In this world, the role of effective feedback systems is critical, as flaws in the design can remain dormant for many years and emerge suddenly when the right set of external circumstances arise. As an example, David Blockley provides an interesting analogy of how failures incubate in his book “Engineering: A very short introduction.”

“…[Imagine] an inflated balloon where the pressure of the air in the balloon represents the ‘proneness to failure’ of a system. … [W]hen air is first blown into the balloon…the first preconditions for [an] accident are established. The balloon grows in size and so does the ‘proneness to failure’ as unfortunate events…accumulate. If [these] are noticed, then the size of the balloon can be reduced by letting air out – in other words, [we] reduce some of the predisposing events and reduce the ‘proneness to failure’. However, if they go unnoticed…, then the pressure of events builds up until the balloon is very stretched indeed. At this point, only a small trigger event, such as a pin or lighted match, is needed to release the energy pent up in the system.”

Often, this final trigger is blamed as the cause of the accident. But it isn’t. If we prick the balloon before blowing it up, it will subsequently leak and not burst. The over-stretched balloon itself is the reason why an accident can happen in the first place. Thus, in order to reduce the likelihood of failure, the accumulation of preconditions has to be monitored closely, and necessary actions proposed to manage the problem.
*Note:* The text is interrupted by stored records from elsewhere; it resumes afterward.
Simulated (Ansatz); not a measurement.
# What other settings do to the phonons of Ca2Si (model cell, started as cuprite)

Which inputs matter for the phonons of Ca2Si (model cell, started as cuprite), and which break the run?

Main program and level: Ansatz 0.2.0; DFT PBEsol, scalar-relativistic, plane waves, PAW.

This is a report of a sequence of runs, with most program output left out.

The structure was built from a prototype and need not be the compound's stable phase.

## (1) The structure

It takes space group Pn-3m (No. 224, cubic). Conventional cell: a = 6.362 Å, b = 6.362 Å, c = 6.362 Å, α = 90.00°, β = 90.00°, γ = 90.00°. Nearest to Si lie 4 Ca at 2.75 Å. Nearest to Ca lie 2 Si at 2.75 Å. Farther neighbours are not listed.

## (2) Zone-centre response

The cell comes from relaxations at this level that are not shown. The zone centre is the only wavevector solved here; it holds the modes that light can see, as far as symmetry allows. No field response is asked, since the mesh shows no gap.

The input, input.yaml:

The main challenge for engineers in the 21st century is not more specialisation, but the integration of design teams from multiple levels to facilitate multi-disciplinary thinking across different functional boundaries. Perhaps, the most important lesson is that it will never be possible to ensure that failures do not occur. We cannot completely eliminate risk, but we can learn valuable lessons from failures and continuously improve engineering systems and design processes to ensure that the risks are acceptable.